TREASURIES-Trim loss in Asia despite rally in gold and oil
TOKYO, Oct 26 (Reuters) - U.S. 10-year Treasury notes edged higher in Asian trading on Friday, trimming some of the losses suffered late in the U.S. trading the previous day and shrugging off gains in gold and oil.
U.S. Treasuries slipped on Thursday as stocks pared losses in a late rebound after a report quelled rumours that insurance giant American International Group (AIG.N) would post a big investment write-down.
Late Thursday, the CNBC cable television channel, citing unidentified sources, reported that it was untrue that AIG would report a big securities write-down. [ID:nN25112334].
Treasuries also suffered late in U.S. trading on Thursday as Microsoft Corp (MSFT.O) reported earnings that exceeded expectations, said a Treasuries trader for a U.S. investment bank in Tokyo.
After their overnight fall, Treasuries pared some losses in Asia on position squaring, market players said.
"It seems that Treasury yields are pulling back a bit because the rise in yields late in yesterday's trading was pretty rapid," said a portfolio manager for a Japanese insurer.
"It doesn't seem to be a move based on any kind of fresh factor," he said.
The 10-year Treasury note rose 4/32 in price to yield 4.372 percent US10YT=RR, inching towards the 4.30 percent level hit in early September that was the lowest since early 2006.
The 30-year Treasury bond rose 6.5/32 in price to yield 4.674 percent US30YT=RR.
Treasuries inched higher in Asia even though U.S. crude futures extended gains to hit a record high CLc1 on Friday and gold hit a 28-year high XAU=.

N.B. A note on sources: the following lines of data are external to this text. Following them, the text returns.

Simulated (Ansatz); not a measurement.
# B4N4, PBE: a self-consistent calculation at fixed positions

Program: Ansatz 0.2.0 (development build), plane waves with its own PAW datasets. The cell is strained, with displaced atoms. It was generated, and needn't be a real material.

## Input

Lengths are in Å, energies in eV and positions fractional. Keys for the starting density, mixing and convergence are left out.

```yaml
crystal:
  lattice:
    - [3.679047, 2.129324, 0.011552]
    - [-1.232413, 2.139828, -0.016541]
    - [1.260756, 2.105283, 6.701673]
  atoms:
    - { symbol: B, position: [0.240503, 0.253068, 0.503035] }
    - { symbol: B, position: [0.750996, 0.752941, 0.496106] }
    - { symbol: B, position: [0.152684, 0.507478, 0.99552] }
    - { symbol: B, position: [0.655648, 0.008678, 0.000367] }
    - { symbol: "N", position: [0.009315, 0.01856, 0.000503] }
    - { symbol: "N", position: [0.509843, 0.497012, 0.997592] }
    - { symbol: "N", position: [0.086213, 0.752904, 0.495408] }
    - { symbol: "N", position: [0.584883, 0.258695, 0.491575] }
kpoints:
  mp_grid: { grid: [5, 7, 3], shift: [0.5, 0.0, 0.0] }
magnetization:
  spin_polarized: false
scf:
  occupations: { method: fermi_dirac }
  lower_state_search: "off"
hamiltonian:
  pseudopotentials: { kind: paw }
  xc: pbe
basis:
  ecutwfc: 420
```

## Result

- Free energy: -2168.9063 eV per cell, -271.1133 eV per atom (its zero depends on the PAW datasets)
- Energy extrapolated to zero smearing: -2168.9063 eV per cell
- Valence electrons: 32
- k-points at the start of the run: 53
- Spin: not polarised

The Federal Reserve is widely expected to cut interest rates by 25 basis points to 4.5 percent at a two-day policy meeting to be held from next Tuesday, to counter a slowdown in the economy.
The market now seems to be bracing for a 25-basis-point rate cut next week and another 25-basis-point rate cut in December, said the portfolio manager for a Japanese insurer.
Later this session, focus will turn to the final October reading of Reuters/University of Michigan consumer sentiment at 1400 GMT, as well as moves in share prices. Economists' median forecast is for the headline reading to have slipped to 82.0 from 83.4, for current conditions to be 98.0 from 97.9 and for consumers' expectations to have slipped to 72.0 from 74.1.